Monday, October 5, 2009

Spotlight On: Poreotics

This week, we're focusing on profiling a few up-and-coming street dance and hip hop choreography teams in southern California.

Today's team is Poreotics, a choreography team with members from Los Angeles and Orange Counties. They've made a name for themselves in the past year and a half, representing at several high-profile choreography showcase competitions. This past weekend, they won 1st place for upper division at the World of Dance Tour in San Mateo. You can see their myspace page here (Photo above is from their myspace.)

What are they known for? First, they've wanted to bring popping technique to the hip hop choreography scene. Their routines have used tutting, dimestopping, robotting, waving, and animation. Second, they're funny. You'll often catch a lot of laughs at their performances as the guys have carved a niche for themselves as humorous jokers who also dance. And third, they've chosen unusual songs in their routines such as Taylor Swift's "Love Story." Somehow, this all works to make one entertaining group. Here's an example of their work from WOD San Mateo.

Poreotics has made a lot of smart moves in the past year and a half. They've arrived at the right time in terms of showcasing their choreography style to the public. It's rare to see popping technique explored in the choreo college scene. Yes, there are teams that have popping-inspired choreography, but few have showcased more than arm, head, and leg isolations and basic waves that travel up and down the body. Mainstream America has recently been exposed to popping-inspired choreography via the Kaba Modern six on ABDC. Many online fans have come to know Mike Song and Tony Tran's work through this exposure. But Poreotics is taking it to another level with a deeper awareness and understanding of popping techniques. They're working with an audience that has been primed to the basics of their style. Also, training with other choreo teams only upgrades their skills. Three of their members have trained with well-known choreo team Pac Modern, from Cal State Long Beach, in the past year.

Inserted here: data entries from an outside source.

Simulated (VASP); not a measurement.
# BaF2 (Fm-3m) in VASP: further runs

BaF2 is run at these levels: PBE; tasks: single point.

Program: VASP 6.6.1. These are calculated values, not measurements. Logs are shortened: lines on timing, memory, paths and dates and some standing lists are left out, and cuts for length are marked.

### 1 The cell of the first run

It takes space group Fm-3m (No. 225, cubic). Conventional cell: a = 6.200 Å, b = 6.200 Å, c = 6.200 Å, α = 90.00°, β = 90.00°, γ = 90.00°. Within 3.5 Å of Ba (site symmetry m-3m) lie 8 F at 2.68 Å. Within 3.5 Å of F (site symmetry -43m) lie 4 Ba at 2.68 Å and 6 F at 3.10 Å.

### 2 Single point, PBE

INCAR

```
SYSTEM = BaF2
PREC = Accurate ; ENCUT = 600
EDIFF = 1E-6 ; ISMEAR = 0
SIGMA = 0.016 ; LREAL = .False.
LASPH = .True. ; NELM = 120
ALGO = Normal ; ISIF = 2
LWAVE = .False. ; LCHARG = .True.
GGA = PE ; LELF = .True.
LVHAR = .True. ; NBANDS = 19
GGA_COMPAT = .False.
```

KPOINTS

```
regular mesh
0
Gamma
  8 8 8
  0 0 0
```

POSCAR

Another smart move Poreotics has done is that they're visible online. Since they performed at numerous showcase competitions, there are plenty of videos of them on Youtube. Their online exposure is saturated, which means they have a presence. For other underground popping crews, they often remain underexposed due to the lack of an online presence. Clearly if you want to build your media identity, you need a presence online. On top of this, there is a visible fan following for Poreotics who are singing their praises. They'll do a lot of promotional work for the team at no cost.

It's a time of great opportunity for Poreotics. They've won the hearts of the choreo college scene. But can they transition onto mainstream television? They've auditioned for past seasons of ABDC. Now, it'll be interesting to see if they make it on to season five. The door's wide open now especially with the recent crowning of We Are Heroes as season four champions. Shane Sparks has also publicly stated to Chris Trondsen of that he'd like to see a "male popping crew" on the next season. But there are challenges. Popping choreography tends to involve intricate, subtle movements. It can be hard to read on wide angle shots on television cameras. Even with We Are Heroes; several of their instant replays from the judges focused on bigger, acrobatic movements from their dancers. Also, we all know that a team's story/narrative is what helps to sell them on the show. Does Poreotics have a compelling story to tell? And finally, will Poreotics humor-driven style translate well to all the weekly challenges they'd face on ABDC?

These guys will have to continue to make smart moves if they transition on to a show like ABDC. They're media saavy and they're determined. And having a strong fan following always helps. Best of luck to them as they take on new challenges in their promising future! Whatever happens, we'll be watching.